Memory
Conversation memory with relevance search.
Overview
Memory stores per-user conversation context and retrieves it by relevance. It uses trigram-based cosine similarity for search — no embeddings API, no vector database. Everything runs inside the binary on SQLite.
API Endpoints
| Method | Path | Description |
|---|---|---|
| POST | /api/memory/{user_id} | Store a memory entry |
| GET | /api/memory/{user_id}/relevant | Find relevant memories by query |
| GET | /api/memory/{user_id} | List all memories for a user |
| DELETE | /api/memory/{user_id}/{id} | Delete a specific memory |
| POST | /api/memory/{user_id}/summarize | Auto-summarize old entries |
Storing Memories
# Store a memory with 30-day TTL curl -X POST http://localhost:4200/api/memory/user_123 \ -d '{"content":"User prefers Python for data tasks", "expires_in":"30d"}' # Store without expiry (persists indefinitely) curl -X POST http://localhost:4200/api/memory/user_123 \ -d '{"content":"User works at Acme Corp in the ML team"}'
The expires_in field accepts durations like 24h, 7d, 30d. Omit it for permanent storage.
Relevance Search
# Find memories relevant to a query curl "http://localhost:4200/api/memory/user_123/relevant?query=python+scripting&limit=5" # Returns entries ranked by relevance_score (0-1) [{"id":"me_8a4f2c","content":"User prefers Python for data tasks","relevance_score":0.87,...}]
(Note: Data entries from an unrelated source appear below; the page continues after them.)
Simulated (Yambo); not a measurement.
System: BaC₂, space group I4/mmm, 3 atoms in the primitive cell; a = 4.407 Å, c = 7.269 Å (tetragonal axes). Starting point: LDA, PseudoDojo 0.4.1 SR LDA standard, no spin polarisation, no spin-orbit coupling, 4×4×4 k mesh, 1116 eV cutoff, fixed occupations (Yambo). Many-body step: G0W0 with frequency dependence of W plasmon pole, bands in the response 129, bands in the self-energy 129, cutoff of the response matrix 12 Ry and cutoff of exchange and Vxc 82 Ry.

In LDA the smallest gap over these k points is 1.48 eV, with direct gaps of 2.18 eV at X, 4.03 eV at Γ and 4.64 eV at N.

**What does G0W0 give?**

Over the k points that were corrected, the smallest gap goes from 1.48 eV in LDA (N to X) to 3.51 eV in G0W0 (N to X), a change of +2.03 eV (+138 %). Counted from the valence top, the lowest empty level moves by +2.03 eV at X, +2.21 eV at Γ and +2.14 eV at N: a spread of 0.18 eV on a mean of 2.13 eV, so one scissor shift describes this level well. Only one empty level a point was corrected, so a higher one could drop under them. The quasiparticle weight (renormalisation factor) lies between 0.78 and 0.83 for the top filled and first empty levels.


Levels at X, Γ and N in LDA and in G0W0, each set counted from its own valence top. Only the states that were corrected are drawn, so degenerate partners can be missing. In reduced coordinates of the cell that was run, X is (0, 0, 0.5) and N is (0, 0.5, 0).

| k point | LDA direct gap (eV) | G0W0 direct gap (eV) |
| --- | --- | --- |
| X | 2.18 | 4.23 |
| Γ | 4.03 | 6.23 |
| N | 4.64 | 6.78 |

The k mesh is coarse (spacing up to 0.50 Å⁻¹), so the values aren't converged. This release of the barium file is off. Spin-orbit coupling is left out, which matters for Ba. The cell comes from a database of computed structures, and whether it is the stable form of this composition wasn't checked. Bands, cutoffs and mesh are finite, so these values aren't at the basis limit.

Search uses trigram cosine similarity with a 0.1 minimum threshold. Results are ranked by score descending. The limit parameter defaults to 5 (max 20).
Auto-Summarization
# Summarize entries older than 7 days curl -X POST http://localhost:4200/api/memory/user_123/summarize # Old entries are combined into a summary and originals deleted {"status":"summarized","entries_removed":12,"summary_id":"me_c91d5f"}
Summarization combines up to 20 entries older than 7 days into a single summary entry, then deletes the originals. Run periodically to keep memory lean.
TTL Expiry
Expired entries are automatically excluded from all queries (list, relevant). No background cleanup job needed — the filter is applied at query time.